Our lab has also developed a novel framework based upon a variational Expectation-Maximization algorithm to assess the likelihood of each observation being anomalous. The computational complexity of the proposed method scales linearly with both the number of observed events and the number of people in the network, while most competing methods exhibit far worse complexities which scale quadratically with the number of people in the network or the number of meetings observed. This makes our method much more well-suited to very large networks, and it requires no parameter tuning. In our simulations, we were able to detect anomalous meetings within a 2000-person network with 100% accuracy using just 200 observations, while alternative approaches based on graphs were significantly more computationally expensive and alternative approaches based on Support Vector Machines resulted in large numbers of falsely detected anomalous meetings.
To run this, you need the following file: demo_varem (Just the variational EM). Inside, you’ll find two .mat files with the preprocessed Enron dataset. You’ll also find three scripts: “demo_synthetic.m”, “demo_enron_subject.m” and “demo_enron_day.m”, which exemplify how to call all the other functions. Run either of these, for results with synthetic data or the Enron data, organized by subject line or by day, respectively. Additionally, you should download and install the lightspeed toolbox for MATLAB from Tom Minka’s page, because of the “logsumexp” function and other improvements: lightspeed toolbox.
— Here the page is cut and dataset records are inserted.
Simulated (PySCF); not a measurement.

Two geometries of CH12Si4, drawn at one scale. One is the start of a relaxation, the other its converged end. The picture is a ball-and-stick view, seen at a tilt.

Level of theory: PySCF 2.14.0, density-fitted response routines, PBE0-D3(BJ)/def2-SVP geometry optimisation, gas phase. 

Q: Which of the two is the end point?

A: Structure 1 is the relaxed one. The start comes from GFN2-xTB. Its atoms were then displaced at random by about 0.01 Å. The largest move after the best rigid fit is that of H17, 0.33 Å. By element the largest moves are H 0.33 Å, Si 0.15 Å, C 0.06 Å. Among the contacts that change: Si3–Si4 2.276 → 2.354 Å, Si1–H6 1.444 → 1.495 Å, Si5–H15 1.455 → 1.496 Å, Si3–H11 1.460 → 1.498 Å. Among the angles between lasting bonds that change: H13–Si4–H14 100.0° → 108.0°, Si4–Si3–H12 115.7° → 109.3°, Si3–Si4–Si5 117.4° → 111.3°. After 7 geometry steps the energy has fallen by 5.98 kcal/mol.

With the synthetic example, you can set the parameters by editing “demo_synthetic.m”. You shouldn’t decrease the number of observations much lower than n=200, unless the dimensionality p is low. You can crank up p as far as your memory will allow. In a laptop with 2 GB RAM, if you keep the MC sample size down at m=1000 and set, say, n=200, you should be able to go as far as p=20,000. The Enron example, organized by day, has p=75,511.
If you intend to run the comparison with the OCSVM algorithm, you’ll need to use the file: demo_ocsvm (Variational EM vs. OCSVM) and also download and install the libsvm toolbox for MATLAB, by Chih-Chung Chang and Chih-Jen Lin: libsvm toolbox. Tip: to get libsvm working on some platforms, you may need to edit “make.m” and replace all references to .obj with .o instead. For comparing with L1O-kNNG, we have included a (probably rather crude) implementation: l1o_knng (Variational EM vs. L1O-kNNG). Extract all the demo_*.zip files to the same directory. Remember to add the toolbox locations to your MATLAB path. Then, run “demo_ocsvm.m” or “demo_l1o_knng.m”. Optionally, you can also just edit “demo_synthetic.m” to set parameters and to mix and match methods for comparison (simply set the corresponding run_* variables equal to one, in the “Initialization” section of the code) and then run the edited “demo_synthetic.m”.